The pastor’s office is a time-honored tradition whose moment has come and gone for a lot of us.
Over the last 35-plus years of ministry, I have spent thousands of hours in my office. Joyful, frustrating, heartbreaking, boring, wonderful, life-changing hours. Hours spent studying, praying, counseling, crying, laughing, discipling, planning, organizing and so much more.
I wouldn’t give them up for anything.
But I have given up my church office. And I doubt I’ll ever go back to having one again.
Some of that is because I’m now the teaching pastor, not the lead pastor. But even if that change hadn’t been made recently, I would probably have given up my office anyway.
If you have a church office and it works for you and the church, by all means keep using it. This isn’t about convincing anyone to give it up. But if you don’t have one, or if you spend as little time in your office as I spent in mine in recent years, here are some reasons why you may not need one at all.
1. We’re More Mobile Now
Until very recently, whenever anyone started a business or planted a church, the first order of business was to buy or rent a building.
Even the local plumber, who spent all day driving from house to house, would rent an office, set up a phone line, hang a sign, and hire an employee to sit there. Why? Because someone had to answer the phone, bill clients, send receipts and so on.

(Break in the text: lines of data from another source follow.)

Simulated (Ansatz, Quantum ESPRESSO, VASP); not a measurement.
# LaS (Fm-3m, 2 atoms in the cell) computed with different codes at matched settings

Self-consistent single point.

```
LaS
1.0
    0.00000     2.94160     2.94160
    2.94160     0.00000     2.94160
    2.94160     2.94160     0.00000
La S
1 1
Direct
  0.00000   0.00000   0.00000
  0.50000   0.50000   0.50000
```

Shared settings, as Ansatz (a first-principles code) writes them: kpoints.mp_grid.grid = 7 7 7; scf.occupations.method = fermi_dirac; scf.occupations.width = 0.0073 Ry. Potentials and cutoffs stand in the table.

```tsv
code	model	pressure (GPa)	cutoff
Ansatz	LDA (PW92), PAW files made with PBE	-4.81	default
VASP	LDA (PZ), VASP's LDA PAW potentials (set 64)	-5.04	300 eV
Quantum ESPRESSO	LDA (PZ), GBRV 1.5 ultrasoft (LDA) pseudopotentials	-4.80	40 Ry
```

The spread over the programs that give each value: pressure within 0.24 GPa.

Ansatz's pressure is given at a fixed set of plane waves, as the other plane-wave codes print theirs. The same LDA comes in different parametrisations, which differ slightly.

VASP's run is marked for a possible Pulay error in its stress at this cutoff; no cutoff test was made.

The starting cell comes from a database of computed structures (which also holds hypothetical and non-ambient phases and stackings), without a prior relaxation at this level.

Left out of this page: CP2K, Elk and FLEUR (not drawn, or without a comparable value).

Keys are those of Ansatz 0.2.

Not any more. Most everything that plumber needs today, from answering calls to setting up appointments to running a credit card, and issuing a receipt can be done on a phone app from their truck.
Many of us don’t need an office, because we don’t need a desk. And we don’t need a desk because we don’t need to put a phone on it. Or a typewriter. Or a computer, a Rolodex, or a fax machine.
It’s been more than a decade since I used a desk to spread out an array of Bible translations, a lexicon, a Bible encyclopedia, a concordance and commentaries to prepare a sermon. All those tools are on my laptop now, which fits very efficiently on… my lap.
2. People Don’t Drop By As Much As They Used To
Our mobile devices have also changed what people expect of their pastor. Instead of walking into the church office, most people make their initial contact with a pastor by phone, email or social media.
Then, if they want to meet face-to-face (an important aspect of ministry that will always be needed) there are multiple options for that. Like a local coffee shop or a multi-function office at the church facility.
3. Offices Cost Too Much
Land is expensive. If your church is blessed to own or rent a building that you have 24/7 access to, you are in a dwindling group of churches – even in rural areas.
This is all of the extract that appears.